I'm writing an openCL kernel to perform a brute force based AI for a puzzle game, but I have a problem with my Kernel code and/or the auxiliary function it calls. Here is my kernel code (I'm confident the inputs are getting passed here correctly): 60 is the global work size set by clEnqueueNDRangeKernel.
The inputs to the kernel are as follows:
__global char * in //dummy input for testing purposes
__global char * board_in, // a large char array containing 60 boards
__global int * lookup, // an array that I use to quickly get the score of scoring moves
Outputs:
__global char * out, //dummy output for testing
__global int * score_out, //an array of 60 scores: one for each board
__global int * row_out, // an array of 60 rows: one for each board evaluated
__global int * col_out // an array of 60 cols: ...
__kernel void helloworld(__global char* in,
__global char* board_in,
__global int* lookup,
__global char* out,
__global int * score_out,
__global int * row_out,
__global int * col_out)
{
int num = get_global_id(0);
char workingBoard[72];
int scoreMat[64];
//set up the array for each thread to use
for(int k=0; k< 72; k++)
{
workingBoard[k] = board_in[num*BOARDSIZE+k];
}
// Make a copy of the score matrix for each thread to use
for(int j=0; j<64; j++)
{
scoreMat[j] = lookup[j];
}
int s=0;
int r=0;
int c=0;
findBestMove(workingBoard,scoreMat,&s,1,&r,&c);
col_out[num] = ?????????
score_out[num] = ???????????
row_out[num] = ???????????????
}
The function findBestMove works like this (Its pretty well tested. I've used it in a CPU implementation for a while): It takes a Board (char array), a score-lookup array, a pointer to what the move scores, the current depth, and a pointer to the row and column. It is supposed to set the score, row, and column. It calls other functions that I define in the same document.

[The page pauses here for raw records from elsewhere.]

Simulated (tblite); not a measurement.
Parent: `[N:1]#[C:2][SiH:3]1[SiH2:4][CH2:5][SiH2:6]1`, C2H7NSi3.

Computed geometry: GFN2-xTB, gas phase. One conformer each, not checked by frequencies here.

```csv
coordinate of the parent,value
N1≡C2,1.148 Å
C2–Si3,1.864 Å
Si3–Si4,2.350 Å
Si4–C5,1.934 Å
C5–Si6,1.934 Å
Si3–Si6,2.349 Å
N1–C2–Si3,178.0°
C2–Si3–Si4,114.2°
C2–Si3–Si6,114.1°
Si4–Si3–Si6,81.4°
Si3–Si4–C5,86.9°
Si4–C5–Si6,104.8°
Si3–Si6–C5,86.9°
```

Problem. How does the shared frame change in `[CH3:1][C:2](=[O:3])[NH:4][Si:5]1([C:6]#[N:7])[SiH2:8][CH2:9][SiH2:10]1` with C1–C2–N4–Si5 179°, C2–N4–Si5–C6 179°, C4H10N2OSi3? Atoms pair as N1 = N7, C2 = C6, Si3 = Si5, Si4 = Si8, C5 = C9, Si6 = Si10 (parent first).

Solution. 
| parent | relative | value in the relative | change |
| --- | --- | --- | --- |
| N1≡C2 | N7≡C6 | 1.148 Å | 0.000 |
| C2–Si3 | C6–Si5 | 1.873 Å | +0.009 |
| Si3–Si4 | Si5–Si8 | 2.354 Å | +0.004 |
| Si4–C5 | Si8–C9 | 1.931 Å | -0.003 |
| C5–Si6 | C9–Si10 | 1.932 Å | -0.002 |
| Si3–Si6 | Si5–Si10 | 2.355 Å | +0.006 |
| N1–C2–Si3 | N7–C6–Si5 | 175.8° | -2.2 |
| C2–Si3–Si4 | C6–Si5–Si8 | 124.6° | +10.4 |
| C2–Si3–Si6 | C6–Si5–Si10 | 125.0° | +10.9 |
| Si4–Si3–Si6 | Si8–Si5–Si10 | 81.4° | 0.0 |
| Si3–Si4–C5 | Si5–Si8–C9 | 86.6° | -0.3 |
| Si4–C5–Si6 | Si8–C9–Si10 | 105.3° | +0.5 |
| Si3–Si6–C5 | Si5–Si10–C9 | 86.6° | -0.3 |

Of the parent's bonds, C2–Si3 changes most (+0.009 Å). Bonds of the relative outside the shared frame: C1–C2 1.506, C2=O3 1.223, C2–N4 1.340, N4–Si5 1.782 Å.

If I run this code snippet on the CPU, I get the proper output:
// workerBoard and lookuparr are set previous to this to be the same as what
//the kernel thread is supposed to have
int s=0;
int r=0;
int c=0;
findBestMove(workerBoard,lookuparr,&s,1,&r,&c);
cout<<s<<","<<r<<","<<c<<endl;
When I run my kernel code, I don't make it past the function call. The function is defined in the same document as the kernel, and doesn't use dynamic memory, function pointers, recursion, or global memory (outside of the kernel args). I do use some #define statements.
I want to set the ???? sections of my kernel to be r, c and s, but as mentioned, I don't get there. Am I making any critical mistakes (note: the kernel passes my code-checker and AMD's kernel Analyzer). Also, I'm pretty new to openCL, so any tips are welcome as well. If I can provide any more information to help answer this question, let me know!